1. The problem statement, all variables and given/known data

2. Relevant equations

3. The attempt at a solution
Line integral of a curve

$I = \int_{ }^{ } yz dx + \int_{ }^{ } zx dy + \int_{ }^{ } xy dz$ with proper limits.

$I = \int_{\frac { \pi }4}^{ \frac { 3 \pi} 4} abc ( \cos^2 t - \sin^2 t ) dt = -abc$

|I| = abc

So, the answer is option (a).

Is this correct?

2. Dec 27, 2017

kuruman

Except for the negative sign the answer correct. You just can't strip the negative sign because it doesn't match one of the choices. What if $-abc$ were a sixth choice? A better way to do this would be to see if $\vec{F}$ can be derived from some scalar function U, such that $\vec{F}=-\vec{\nabla}U$ (Hint: It can). Think of $\vec{F}$ as a conservative force and $U$ as the potential from which it is derived. Then the integral depends on the end points, i.e. $I=U(t_2)-U(t_1)$.

3. Dec 27, 2017

Pushoam

I had the impression that value of I = |I| (which is wrong according to your above comment). So, I removed the negative sign.

I did the calculation again and I got -abc.
$I = \int_{\frac { \pi }4}^{ \frac { 3 \pi} 4} abc ( \cos^2 t - \sin^2 t ) dt =$
$\frac { \sin{(2t)}} 2 |_ {\frac { \pi }4} ^{ \frac { 3 \pi} 4} abc = -abc$

I do not see what is wrong in the above calculation.

Taking $\vec F = - \nabla U$

I have to calculate $U = - \int \vec F \cdot d \vec x$ $= -abc = \frac { \sin{ (2t)}} 2$

Then, I have to calculate $\int \vec F \cdot d \vec x$ for t going from $\frac { \pi} 4 ~ to ~ \frac { 3 \pi }4$ .

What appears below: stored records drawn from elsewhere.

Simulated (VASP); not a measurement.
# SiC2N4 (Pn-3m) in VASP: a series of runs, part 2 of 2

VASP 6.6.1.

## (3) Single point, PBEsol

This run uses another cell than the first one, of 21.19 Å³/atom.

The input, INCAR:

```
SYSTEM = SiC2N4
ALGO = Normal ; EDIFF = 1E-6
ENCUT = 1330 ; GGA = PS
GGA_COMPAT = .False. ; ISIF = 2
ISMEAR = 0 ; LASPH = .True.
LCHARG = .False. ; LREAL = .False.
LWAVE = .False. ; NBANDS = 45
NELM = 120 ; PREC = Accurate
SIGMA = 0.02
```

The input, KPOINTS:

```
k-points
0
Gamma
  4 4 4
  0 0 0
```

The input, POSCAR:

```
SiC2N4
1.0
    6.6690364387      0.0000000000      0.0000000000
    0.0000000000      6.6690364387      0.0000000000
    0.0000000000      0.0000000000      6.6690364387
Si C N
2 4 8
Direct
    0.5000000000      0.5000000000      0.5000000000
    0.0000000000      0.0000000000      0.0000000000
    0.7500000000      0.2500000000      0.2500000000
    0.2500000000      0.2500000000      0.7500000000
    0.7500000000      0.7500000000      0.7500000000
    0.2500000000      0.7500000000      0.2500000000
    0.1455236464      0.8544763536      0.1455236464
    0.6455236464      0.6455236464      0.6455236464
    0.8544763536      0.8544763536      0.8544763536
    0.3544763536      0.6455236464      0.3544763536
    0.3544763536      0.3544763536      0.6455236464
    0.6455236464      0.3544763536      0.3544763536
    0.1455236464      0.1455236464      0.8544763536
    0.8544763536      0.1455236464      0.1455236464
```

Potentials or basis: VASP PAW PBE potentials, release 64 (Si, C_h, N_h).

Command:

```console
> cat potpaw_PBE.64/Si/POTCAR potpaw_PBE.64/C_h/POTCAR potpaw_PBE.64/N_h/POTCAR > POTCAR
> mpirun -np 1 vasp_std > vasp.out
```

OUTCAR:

This gives $U(\frac { \pi} 4) – U(\frac {3 \pi} 4)$ , which is again –abc.

I am not getting what mistake I am doing here, but I am coming towards the same answer.

4. Dec 27, 2017

Staff: Mentor

This is what I get, as well. It's not unheard of for posted answers to have typos.
The line integral calculation should be pretty straightforward. I don't see why you would need to do this.

5. Dec 27, 2017

kuruman

I also get this answer after discovering an excess of a negative sign.

6. Dec 28, 2017

Staff: Mentor

So I'm thinking that there's a typo in the answer.

7. Dec 28, 2017

Pushoam

So, I = -abc
And value of I = |I| = abc
Is this correct?

8. Dec 28, 2017

kuruman

I think so too. I did it two ways, using OP's method and using the scalar function but introduced an extraneous negative sign in the latter which got me going for a short while.
The value of the integral is I = - abc as we all agree by now. Why do you feel you should take the absolute value?

9. Dec 28, 2017

Staff: Mentor

I agree that I = -abc, but $I \ne |I|$. You can't just arbitrarily take the absolute value.

10. Dec 28, 2017

Staff: Mentor

I would say to force the computed answer to agree with the posted answer. This is not a good reason to do so.

11. Dec 28, 2017

Pushoam

Actually, I am having problem with the word " value".
I thought value of I = |I|...(1)
But,(1) is wrong.
value of I = the integral which I get after the calculation
absolute value of I = |I|

12. Dec 28, 2017

kuruman

Values can be positive or negative. Absolute values are positive only. The question does not specify "absolute".

13. Dec 28, 2017

Staff: Mentor

No. The value of I is whatever it is -- positive, negative, or zero. I = |I| if and only if I >= 0.